ISLAMABAD: The Digital Rights Foundation (DRF) has expressed concerns over the ongoing surveillance of women and girls in private spaces through unregulated CCTV cameras in women’s shelters, hostels, universities, and salons, invading their right to privacy and dignity in private spaces.

According to the 2023 Gender Gap report, Pakistan ranks 142 out of 146 countries in terms of gender parity, including economic participation and opportunity, educational attainment, health and survival, and political empowerment.

The DRF statement said that women are already exceedingly subjected to gender-based violence, harassment, and social surveillance by society, which in turn pushes them to seek refuge in gender-segregated private spaces such as these.

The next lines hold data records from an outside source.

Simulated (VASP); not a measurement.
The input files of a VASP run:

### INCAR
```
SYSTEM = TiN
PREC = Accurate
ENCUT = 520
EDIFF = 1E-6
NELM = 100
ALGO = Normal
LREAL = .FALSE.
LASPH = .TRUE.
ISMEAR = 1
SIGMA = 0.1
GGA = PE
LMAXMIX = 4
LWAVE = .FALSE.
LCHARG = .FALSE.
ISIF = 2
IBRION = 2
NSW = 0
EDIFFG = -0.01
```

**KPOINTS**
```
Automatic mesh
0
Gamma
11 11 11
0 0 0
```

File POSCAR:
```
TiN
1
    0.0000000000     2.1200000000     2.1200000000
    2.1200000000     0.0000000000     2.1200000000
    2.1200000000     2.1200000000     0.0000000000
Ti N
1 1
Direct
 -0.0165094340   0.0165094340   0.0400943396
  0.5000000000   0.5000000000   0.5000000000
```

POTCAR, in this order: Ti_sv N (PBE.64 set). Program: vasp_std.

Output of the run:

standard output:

With women’s participation being severely limited and restricted in the country, they are significantly more financially dependent, prompting them to look towards spaces like Darul Amans. Women residing in Darul Amans were largely vulnerable, particularly when they face little to no familial support and seek refuge.

The DRF has said that women living in these shelters have also complained of gross mistreatment and abuse at the hands of those in charge at these centres.

The DRF has referred to the Rawalpindi Darul Aman incident and the Lahore women’s hostel where hidden cameras were found on the premises of the building.

These repeated instances of CCTV cameras being installed in private spaces under the guise of safety, and the footage being misused, serve as a direct invasion of privacy and threat to women’s physical safety, creating a hostile environment of mistrust and insecurity among women at large.

The DRF report also referred to CCTV cameras installed in women’s salons, where the footage and data have later been employed as blackmail material.

In 2019, students from the University of Balochistan protested in the wake of CCTV camera footage being used by security personnel to harass and blackmail students and women on campus.

The DRF’s Cyber Harassment Helpline has so far received 16,849 complaints from across Pakistan, with 58.5 per cent of them from women. The DRF added that there was a rising trend where women were captured on camera without their consent, in addition to the misuse of their intimate images through blackmail and intimidation.

The DRF has demanded transparent investigations into these violative incidents related to employing unregulated CCTV cameras that violate women’s privacy by the Ministry of Human Rights and IT Ministry.

They also demanded the involvement of women’s rights and digital rights groups in consultations around the proposed data protection bill to address the existing gaps.